HDU 2680 Choose the best route

Choose the best route

Time Limit: 2000/1000 MS (Java/Others) Memory Limit: 32768/32768 K (Java/Others)

Total Submission(s): 13397 Accepted Submission(s): 4338

Problem Description

One day , Kiki wants to visit one of her friends. As she is liable to carsickness , she wants to arrive at her friend’s home as soon as possible . Now give you a map of the city’s traffic route, and the stations which are near Kiki’s home so that she can take. You may suppose Kiki can change the bus at any station. Please find out the least time Kiki needs to spend. To make it easy, if the city have n bus stations ,the stations will been expressed as an integer 1,2,3…n.

Input

There are several test cases.

Each case begins with three integers n, m and s,(n<1000,m<20000,1<=s<=n) n stands for the number of bus stations in this city and m stands for the number of directed ways between bus stations .(Maybe there are several ways between two bus stations .) s stands for the bus station that near Kiki’s friend’s home.

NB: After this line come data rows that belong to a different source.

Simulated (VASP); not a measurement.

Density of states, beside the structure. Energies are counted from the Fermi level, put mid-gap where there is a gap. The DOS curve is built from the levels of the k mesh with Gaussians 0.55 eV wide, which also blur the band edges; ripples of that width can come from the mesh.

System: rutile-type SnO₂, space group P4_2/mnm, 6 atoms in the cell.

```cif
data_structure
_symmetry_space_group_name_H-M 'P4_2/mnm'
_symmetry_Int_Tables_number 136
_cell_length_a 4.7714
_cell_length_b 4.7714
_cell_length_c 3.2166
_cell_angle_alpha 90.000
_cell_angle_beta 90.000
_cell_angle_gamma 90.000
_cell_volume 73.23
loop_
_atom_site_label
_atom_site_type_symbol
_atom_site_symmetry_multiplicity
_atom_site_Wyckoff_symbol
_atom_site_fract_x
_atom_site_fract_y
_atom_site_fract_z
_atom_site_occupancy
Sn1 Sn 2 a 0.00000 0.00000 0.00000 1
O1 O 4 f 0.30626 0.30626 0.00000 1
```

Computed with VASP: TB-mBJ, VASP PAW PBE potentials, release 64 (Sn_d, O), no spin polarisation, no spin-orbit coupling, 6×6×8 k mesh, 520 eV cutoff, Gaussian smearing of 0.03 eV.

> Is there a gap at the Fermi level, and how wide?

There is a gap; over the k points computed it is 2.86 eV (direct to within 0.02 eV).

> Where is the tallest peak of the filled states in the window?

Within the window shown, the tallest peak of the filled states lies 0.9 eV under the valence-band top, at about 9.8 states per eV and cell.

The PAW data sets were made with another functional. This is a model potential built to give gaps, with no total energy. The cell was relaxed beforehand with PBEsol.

Then follow m lines ,each line contains three integers p , q , t (0<t<=1000). means from station p to station q there is a way and it will costs t minutes .

Then a line with an integer w(0<w<n), means the number of stations Kiki can take at the beginning. Then follows w integers stands for these stations.

Output

The output contains one line for each data set : the least time Kiki needs to spend ,if it’s impossible to find such a route ,just output “-1”.

Sample Input

5 8 5

1 2 2

1 5 3

1 3 4

2 4 7

2 5 6

2 3 5

3 5 1

4 5 1

2

2 3

4 3 4

1 2 3

1 3 4

2 3 2

1

1

Sample Output

1

-1

Author

dandelion

Source

2009浙江大学计算机研考复试（机试部分）——全真模拟

解析：多源最短路，不过本题可以转化为单源最短路，因为终点是相同的。反向建图后，终点到各点的距离等于原图各点到终点的距离。

#include <cstdio>
#include <cstring>
#include <algorithm>
using namespace std;

const int INF = 0x3f3f3f3f;
const int MAXN = 1000+5;
int e[MAXN][MAXN];
int dis[MAXN];
bool vis[MAXN];
int n, m, s;

void dijkstra()
{
memset(vis, 0, sizeof vis);
vis[s] = true;
for(int i = 1; i <= n; ++i)
dis[i] = e[s][i];
for(int i = 1; i < n; ++i){
int min_dis = INF, u;
for(int j = 1; j <= n; ++j){
if(!vis[j] && dis[j] < min_dis)
min_dis = dis[u = j];
}
if(min_dis == INF)
return;
vis[u] = true;
for(int v = 1; v <= n; ++v)
dis[v] = min(dis[v], dis[u]+e[u][v]);
}
}

void solve()
{
dijkstra();
int res = INF;
int w, b;
scanf("%d", &w);
while(w--){
scanf("%d", &b);
res = min(res, dis[b]);
}
printf("%d\n", res == INF ? -1 : res);
}

int main()
{
while(~scanf("%d%d%d", &n, &m, &s)){
for(int i = 1; i <= n; ++i)
for(int j = 1; j <= n; ++j)
e[i][j] = (i == j ? 0 : INF);
int p, q, t;
while(m--){
scanf("%d%d%d", &p, &q, &t);
e[q][p] = min(e[q][p], t);  //反向建图，p->q变为q->p
}
solve();
}
return 0;
}